Anne Halsall is the co-founder and chief product officer of Winnie, a digital platform that helps parents connect with childcare providers, daycare centers and preschools. She met her co-founder Sara Mauskopf while working at Postmates. “We bonded as the only moms in product, and we’d talk about how few tech solutions exist for parents. It’s a culture shock for millennials. You are used to having an app for everything, but then becoming a parent is like taking a step back in time. So we quit our jobs and started work on Winnie!”
Motherhood has changed Anne’s career in so many ways, both good and bad. “We couldn’t figure out childcare with my first. I didn’t think we could afford a nanny—plus, I had no idea how to find one or manage one. The daycares I could find online were all full. My six weeks of leave ran out and I quit my full-time job at a promising startup because we just couldn’t figure it out. I came back eventually, but took a salary hit and unvested equity. It wasn’t great.” But it was an experience that eventually led to Winnie, helping other parents solve those problems more easily.

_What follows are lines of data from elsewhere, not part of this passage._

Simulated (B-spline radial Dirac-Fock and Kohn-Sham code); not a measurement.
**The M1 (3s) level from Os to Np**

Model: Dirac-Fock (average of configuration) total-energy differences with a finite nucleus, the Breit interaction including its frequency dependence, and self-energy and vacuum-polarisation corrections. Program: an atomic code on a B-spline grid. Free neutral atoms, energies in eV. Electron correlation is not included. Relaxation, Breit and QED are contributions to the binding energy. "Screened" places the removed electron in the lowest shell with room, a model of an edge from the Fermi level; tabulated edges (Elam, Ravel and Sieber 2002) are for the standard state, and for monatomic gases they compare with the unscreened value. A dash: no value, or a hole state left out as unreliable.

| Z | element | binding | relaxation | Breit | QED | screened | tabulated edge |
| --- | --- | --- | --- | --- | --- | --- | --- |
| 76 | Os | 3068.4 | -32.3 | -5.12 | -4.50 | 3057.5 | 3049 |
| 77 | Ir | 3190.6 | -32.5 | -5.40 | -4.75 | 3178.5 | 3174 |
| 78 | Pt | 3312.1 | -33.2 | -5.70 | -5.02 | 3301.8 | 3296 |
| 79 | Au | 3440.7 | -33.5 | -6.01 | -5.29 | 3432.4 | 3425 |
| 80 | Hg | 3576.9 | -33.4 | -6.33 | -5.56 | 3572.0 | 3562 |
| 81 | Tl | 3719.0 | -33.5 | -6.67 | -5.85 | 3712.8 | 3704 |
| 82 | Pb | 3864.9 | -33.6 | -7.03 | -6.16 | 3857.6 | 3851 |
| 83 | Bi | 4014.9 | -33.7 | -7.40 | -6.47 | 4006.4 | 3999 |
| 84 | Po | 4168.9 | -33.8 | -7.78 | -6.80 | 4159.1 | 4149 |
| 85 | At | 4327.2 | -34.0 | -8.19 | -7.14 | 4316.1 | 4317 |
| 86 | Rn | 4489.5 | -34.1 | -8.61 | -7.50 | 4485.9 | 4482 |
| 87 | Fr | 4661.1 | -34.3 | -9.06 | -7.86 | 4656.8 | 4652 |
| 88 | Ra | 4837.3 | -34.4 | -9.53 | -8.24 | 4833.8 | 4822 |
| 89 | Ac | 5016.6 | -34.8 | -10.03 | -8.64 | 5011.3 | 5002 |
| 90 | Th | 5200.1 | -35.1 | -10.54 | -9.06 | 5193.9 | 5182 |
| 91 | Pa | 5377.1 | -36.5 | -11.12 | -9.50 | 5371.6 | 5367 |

“Childcare challenges are many and diverse—cost, availability, quality—but there is also huge a problem of information. A large segment of licensed daycare providers are not online in any meaningful way. Can you imagine searching for restaurants and half of your options don't even show up? What ends up happening with childcare is that the parent — usually the mother — feels like she has fewer options than she actually does. That is a big, big problem. Maybe she would prefer to work fewer hours but can't find a program with part-time options, so she feels stuck in her full-time position paying for full-time care. Maybe she only considers higher-priced centers and ends up leaving the paid workforce because she can't justify the costs. The downstream effects of this information problem on women's health and happiness are significant. We need to fix it.”
For Anne, “a family-friendly culture is the same thing as an employee-friendly culture. We value impact and results, not hours spent in the office. We use tools like Slack and Google Docs to make it easy to collaborate without being in the same room together. No one is expected to work long hours, and everyone is expected to have a life outside work. When flexibility is baked into the process I truly believe it makes everyone happier and more productive — not just parents.”
“We also offer very good health coverage and cover a sizable portion of the cost for dependents. This is a tough thing at an early stage startup, but at the end of the day we want our employees to feel like they don't have to make compromises to work at Winnie, especially not with their own health or the health of their family. We also are one of very, very few tech startups that offers 12 weeks of paid parental leave for both men and women.”
She also mentions that the unique schedule at her children’s school helps her and her husband in their professional lives as well, “Their school day goes until 5 pm, and the day includes a variety of extracurriculars like music, art, and dance. Instead of having to figure out what to do from 3 - 5pm or schlep them around to their activities ourselves, it's all built into their day.”
Startup work is demanding, but so worth it, Anne says, “My oldest son is six and tells anyone who will listen that his mom is ‘the boss of Winnie’ and he is going to work there someday. So I'm pretty motivated to keep this thing going for him!”